Perplexity is Actually Naive Bayes

$\DeclareMathOperator*{\argmin}{arg\,min}$ $\DeclareMathOperator*{\argmax}{arg\,max}$ $\DeclareMathOperator*{\sign}{sign}$

Before everything, it’s for everyone’s good to define some of the notations at the very beginning:

Sentence of length $N$: $W=w_1w_2…w_i…w_N$

Perplexity: $PP(W)=p(W)^{-1/N}=p(w_1w_2…w_N)^{-1/N}$

Perplexity is usually used to test how much the test set correlates to a language model. The lower the perplexity, the more correlation the test set has with the language model. So, it is useful in classifying a sentence (negative/ positive reviews, topic classification, etc.) by training language models for different classification and compare their perplexity with test sentence. The test sentence is most likely to be in the class of the language model having the lowest perplexity with it.
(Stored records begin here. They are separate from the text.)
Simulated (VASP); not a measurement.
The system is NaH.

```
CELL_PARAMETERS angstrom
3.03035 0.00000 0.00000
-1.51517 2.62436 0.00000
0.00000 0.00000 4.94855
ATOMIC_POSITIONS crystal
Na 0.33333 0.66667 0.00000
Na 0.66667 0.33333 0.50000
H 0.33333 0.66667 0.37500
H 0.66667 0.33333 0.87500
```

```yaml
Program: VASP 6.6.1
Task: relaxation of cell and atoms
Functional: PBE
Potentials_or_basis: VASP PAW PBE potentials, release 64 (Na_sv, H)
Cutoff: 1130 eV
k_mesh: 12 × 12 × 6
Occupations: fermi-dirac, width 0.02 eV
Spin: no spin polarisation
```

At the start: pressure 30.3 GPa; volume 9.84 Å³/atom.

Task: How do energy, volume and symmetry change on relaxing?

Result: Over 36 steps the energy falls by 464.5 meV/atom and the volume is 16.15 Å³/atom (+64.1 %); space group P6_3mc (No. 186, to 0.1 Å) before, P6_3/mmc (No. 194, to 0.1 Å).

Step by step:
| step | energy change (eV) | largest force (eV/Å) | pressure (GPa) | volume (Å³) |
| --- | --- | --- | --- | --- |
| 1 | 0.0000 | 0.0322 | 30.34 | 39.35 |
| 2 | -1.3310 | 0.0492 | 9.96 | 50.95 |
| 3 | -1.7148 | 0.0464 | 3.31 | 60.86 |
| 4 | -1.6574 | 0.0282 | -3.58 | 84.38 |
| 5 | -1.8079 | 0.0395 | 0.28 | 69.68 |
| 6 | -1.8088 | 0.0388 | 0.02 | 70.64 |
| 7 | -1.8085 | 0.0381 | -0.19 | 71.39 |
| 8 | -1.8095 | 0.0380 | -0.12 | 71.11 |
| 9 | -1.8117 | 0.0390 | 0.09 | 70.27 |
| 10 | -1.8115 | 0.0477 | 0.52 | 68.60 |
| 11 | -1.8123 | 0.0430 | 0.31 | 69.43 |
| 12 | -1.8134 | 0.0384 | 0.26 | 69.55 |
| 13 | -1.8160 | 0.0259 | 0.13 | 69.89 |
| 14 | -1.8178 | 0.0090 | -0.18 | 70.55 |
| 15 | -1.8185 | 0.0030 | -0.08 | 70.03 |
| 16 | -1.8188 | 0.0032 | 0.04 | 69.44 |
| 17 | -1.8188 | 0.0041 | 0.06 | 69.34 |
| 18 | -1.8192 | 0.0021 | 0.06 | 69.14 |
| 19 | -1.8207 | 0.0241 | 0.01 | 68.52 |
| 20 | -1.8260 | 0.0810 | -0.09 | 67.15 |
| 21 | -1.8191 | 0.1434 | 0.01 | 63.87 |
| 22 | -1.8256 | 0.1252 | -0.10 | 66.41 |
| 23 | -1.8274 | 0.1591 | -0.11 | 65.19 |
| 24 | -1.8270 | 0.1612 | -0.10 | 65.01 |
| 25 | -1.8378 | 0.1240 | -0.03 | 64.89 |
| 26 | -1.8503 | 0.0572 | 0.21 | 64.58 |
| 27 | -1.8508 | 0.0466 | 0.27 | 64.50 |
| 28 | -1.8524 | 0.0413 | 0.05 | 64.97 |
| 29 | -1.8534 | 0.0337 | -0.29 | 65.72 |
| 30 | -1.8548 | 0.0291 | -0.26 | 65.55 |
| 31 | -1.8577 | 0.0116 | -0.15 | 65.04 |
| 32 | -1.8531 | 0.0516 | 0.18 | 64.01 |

Then let’s talk about why its doing the same thing as Naive Bayes. I will demonstrate that by discussing a binary classification problem: positive/ negative reviews classification. It will be self-proving to extend it to multinomial classification after this.

The language model way of doing it is to get:

$\argmin\limits_{c\in{-1,1}} PP(W|y=c) $

$= \argmin\limits_{c\in{-1,1}} p(W|y=c)^{-1/N}$

$=\argmax\limits_{c\in{-1,1}} p(W|y=c)$

While in Naive Bayes, we are exactly dealing with this!!

$\argmax\limits_{c\in{-1,1}} p(W|y=c)$

Similarly, multinomial classification only replace $c\in{-1,1}$ with $c\in C$, with $C$ representing all the possible classes. Then it’s getting much more clear now.

$\argmax\limits_{c\in{-1,1}} p(W|y=c)$

$=\argmax\limits_{c\in{-1,1}} p(w_1|y=c)p(w_1|w_2,y=c)…p(w_i|w_{i+1},y=c)…p(w_{N-1}|w_N,y=c)$ (called introducing Naive Bayes rules for NB, and Ngram for language model)

$=\argmax\limits_{c\in{-1,1}} \log p(w_0w_1|y=c)+\log p(w_1|w_2,y=c)+…+\log p(w_i|w_{i+1},y=c)+…+\log p(w_{N-1}|w_N,y=c)$ How do we relate this to n-gram model? If we see the above equation as $y = \vec{w}\vec{x}$, then let’s just think both $\vec{w}$ and $\vec{x}$ as vectors of size $V^n$ with $V$ representing vocabulary size. Then these vectors can represent any n-gram in the language model and it is straightforward that each value in the $\vec{w}$ represents the log-likelihood of certain n-gram, while each value in the $\vec{x}$ represents whether that n-gram appears in the sentence, so $\vec{x}[i]\in {1, -1}, (1\leq i\leq N)$. And from now on we can represent the correlation of a sentence with a language model by computing $y=\vec{w}\cdot\vec{x}$, the larger the $y$, the higher the probability, the more correlation they have.

And for binary classification, we can have:

$y_P=\vec{w_P}\cdot\vec{x}, y_N=\vec{w_N}\cdot\vec{x}$

$y=\sign y_P\cdot P(y=1)-y_N\cdot P(y=-1) $

$y=\sign (\vec{w_P}\cdot P(y=1)-\vec{w_N}\cdot P(y=-1))\cdot\vec{x}$, don’t forget the prior here

$y=\sign \vec{w}\cdot\vec{x}, (\vec{w}=\vec{w_P}\cdot P(y=1)-\vec{w_N}\cdot P(y=-1))$

Finally, we transformed the perplexity problem into a linear classifier form.